At this point in the summer, you might be wondering whether your early elementary-school child has learned a lot since school ended — or if he actually lost ground and been victim to the infamous “summer slide.” Regardless of your child’s age, remember this:
To understand what you read, it helps to already know a lot about the topic you’re reading about. When you have a lot of prior knowledge, even the more difficult books or articles are easier to understand because you can use what you know to help you figure it all out.
So if you are a lawyer, for example, you will have an easier time reading an article that describes the details of a big court case than I will. While I might be able to read the words of the article and generally understand it, if the text is full of legal terms and goes into specifics about the prosecution team’s strategies, your legal background and knowledge will mean that you can take more away from the reading of that article than I can, and you will also do a better job of writing and talking about what the author said. In other words, we can surely both read the words fluently, but your familiarity with the vocabulary and topic will mean that you comprehend more easily and more deeply than I do.
Why do I bring this up? Why should all that talk of “prior knowledge” make you feel good at this point in mid August? Because chances are you helped your child learn or learn more about a lot of things this summer!
- When you read to him and talked to him about each book’s topic, he built up prior knowledge (e.g., the book about space travel that helped prepare him for the biography about Neil Armstrong that he will read in class this year or in a year to come).
- When you brought him to places he hadn’t been before or had different experiences in familiar places, he expanded his knowledge about a topic and started thinking about things in a different way (e.g., when you went to the park and spent time looking and discussing the busy ants and the ant hill, you prepared him for the book he will read someday in science class about animal habitats).

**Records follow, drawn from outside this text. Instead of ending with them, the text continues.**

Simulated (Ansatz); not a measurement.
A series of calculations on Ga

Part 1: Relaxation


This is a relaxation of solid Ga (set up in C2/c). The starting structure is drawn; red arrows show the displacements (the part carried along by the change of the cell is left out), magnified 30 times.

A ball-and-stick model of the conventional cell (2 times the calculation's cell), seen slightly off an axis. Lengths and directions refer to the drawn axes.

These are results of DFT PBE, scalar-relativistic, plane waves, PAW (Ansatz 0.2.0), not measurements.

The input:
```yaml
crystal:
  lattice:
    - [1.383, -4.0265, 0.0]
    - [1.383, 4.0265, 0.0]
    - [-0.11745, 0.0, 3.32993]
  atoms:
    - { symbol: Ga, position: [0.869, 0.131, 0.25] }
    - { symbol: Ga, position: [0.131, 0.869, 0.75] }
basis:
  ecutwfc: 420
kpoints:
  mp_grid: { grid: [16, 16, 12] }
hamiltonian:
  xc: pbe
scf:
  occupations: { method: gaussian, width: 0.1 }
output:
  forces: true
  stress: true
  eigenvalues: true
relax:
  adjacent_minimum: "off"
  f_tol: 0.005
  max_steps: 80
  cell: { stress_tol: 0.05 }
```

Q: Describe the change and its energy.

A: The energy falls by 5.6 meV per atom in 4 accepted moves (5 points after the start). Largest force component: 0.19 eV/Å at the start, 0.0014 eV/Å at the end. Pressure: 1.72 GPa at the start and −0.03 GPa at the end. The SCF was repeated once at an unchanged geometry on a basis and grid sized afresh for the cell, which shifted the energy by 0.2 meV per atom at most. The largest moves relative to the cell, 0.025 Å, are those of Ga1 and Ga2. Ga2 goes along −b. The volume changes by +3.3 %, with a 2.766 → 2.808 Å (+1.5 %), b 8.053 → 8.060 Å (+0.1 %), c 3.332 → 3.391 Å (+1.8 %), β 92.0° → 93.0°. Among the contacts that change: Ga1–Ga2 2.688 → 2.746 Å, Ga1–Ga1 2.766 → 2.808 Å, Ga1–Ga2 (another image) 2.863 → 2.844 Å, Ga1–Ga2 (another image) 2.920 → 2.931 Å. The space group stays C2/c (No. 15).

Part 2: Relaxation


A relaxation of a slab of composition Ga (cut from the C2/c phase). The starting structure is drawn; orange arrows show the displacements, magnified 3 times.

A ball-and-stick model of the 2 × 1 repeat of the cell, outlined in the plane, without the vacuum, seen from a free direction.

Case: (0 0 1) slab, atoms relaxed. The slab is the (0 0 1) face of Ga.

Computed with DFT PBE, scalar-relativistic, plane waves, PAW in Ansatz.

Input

- When you talked to him about how what you do today is different from how you did the same thing when you were younger, you helped him look at the world around him from a larger perspective, think about the passage of time, and compare and contrast behaviors (e.g., when you talked about the camera you had when you were younger and how most people just use their phones to take pictures now, you prepared him to read and think about the article he will come across in social studies about how technology has changed everyday life).
In other words, pat yourself on the back for every time you helped your child build knowledge about the world and think more expansively through the everyday conversations you chose to start with him. That background knowledge will help him when he reads and tries to make sense of any texts that cover the same or similar topics, or that ask him to wrestle with similar ideas.
And if you read this and wonder if you had enough of those conversations….start today!